Thursday October 30, 2008

Economy of the Future

In an op-ed piece, University of Dayton President Daniel J. Curran argues for support of urban education, especially the passage of the Dayton Public Schools' operating levy.

(This op-ed piece by University of Dayton President Daniel J. Curran appeared in the Dayton Daily News on Oct. 29, 2008.)

High school graduates make more money than dropouts do. College graduates make even more.

According to a recent report issued by Jobs for the Future, the wage advantage of a college degree over a high school diploma has increased "$1 million over a working life."

In essence, communities with educated citizens have more potential to thrive economically because they have an expanded middle class. Students who attend strong K-12 schools with excellent teachers are more likely than others to graduate from high school and more inclined to decide to go to college. Excellent schools need adequate support.

For many years and in many urban areas, students have been hurt by their schools having inadequate funding, their communities having too few resources. Dayton is no exception. The failure of the school levy in 2007 hurt the young people in our community who are most in need of help to reach their full potential.

Locally, urban schools have made valiant efforts to provide students with the educational opportunities they need. But the schools lack resources.

Yet they have made significant strides to overcome these obstacles. Dayton's Catholic schools are creating collaborative arrangements to leverage essential resources. The Dayton Public Schools are creating a variety of educational options — such as the Dayton Early College Academy, neighborhood schools and single-gender schools — that provide excellent educational opportunities.

These positive signs are welcome to the University of Dayton, Wright State University, Central State University and Sinclair Community College — all working in partnership to improve urban education and make a college education an achievable dream.

They are welcome to local businesses that need educated employees. They are welcome to a community re-creating itself in harsh economic times. They are also essential if Ohio and the Dayton region are going to experience economic rejuvenation.

With the right support, students from both urban and suburban communities will be productive; they will succeed. Without our support, they will find it virtually impossible to experience success.

Equally important, our community will be unable to realize its full potential. We cannot lose the intellectual capital of our young people because we failed to provide sufficient educational support.

I realize the very real financial challenges families in our community face. Now, more than ever, it's important to step up and support all of our schools — urban and suburban — because the economic future of our community depends upon it.

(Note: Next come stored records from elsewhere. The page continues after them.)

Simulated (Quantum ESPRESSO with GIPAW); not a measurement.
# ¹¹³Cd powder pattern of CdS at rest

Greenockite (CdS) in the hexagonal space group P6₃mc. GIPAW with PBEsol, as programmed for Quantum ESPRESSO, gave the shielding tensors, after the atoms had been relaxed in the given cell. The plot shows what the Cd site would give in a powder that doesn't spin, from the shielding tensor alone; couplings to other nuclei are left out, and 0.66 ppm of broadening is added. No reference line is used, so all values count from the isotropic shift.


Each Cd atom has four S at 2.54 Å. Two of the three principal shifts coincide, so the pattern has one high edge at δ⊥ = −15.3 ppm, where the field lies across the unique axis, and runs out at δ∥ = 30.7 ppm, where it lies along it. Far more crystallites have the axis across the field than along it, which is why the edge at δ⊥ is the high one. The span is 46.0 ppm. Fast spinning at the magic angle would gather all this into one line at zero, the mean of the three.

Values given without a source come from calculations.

Voters haven't approved an operating levy for Dayton Public Schools since 1992. The proposed levy — less than a third of the size of the one voters rejected in 2007 — will cost the average homeowner $8 a month. In the past two years, the Dayton Public Schools have cut more than $30 million from the budget and eliminated hundreds of positions. We cannot afford to cut more teachers.

Because our community must succeed, because of the commitment of the University of Dayton and its Marianist founders to education and to justice, I am strongly committed to efforts throughout the region to improve our schools and am especially committed to supporting the Dayton Public Schools' Issue 52.

— Daniel J. Curran is president of the University of Dayton.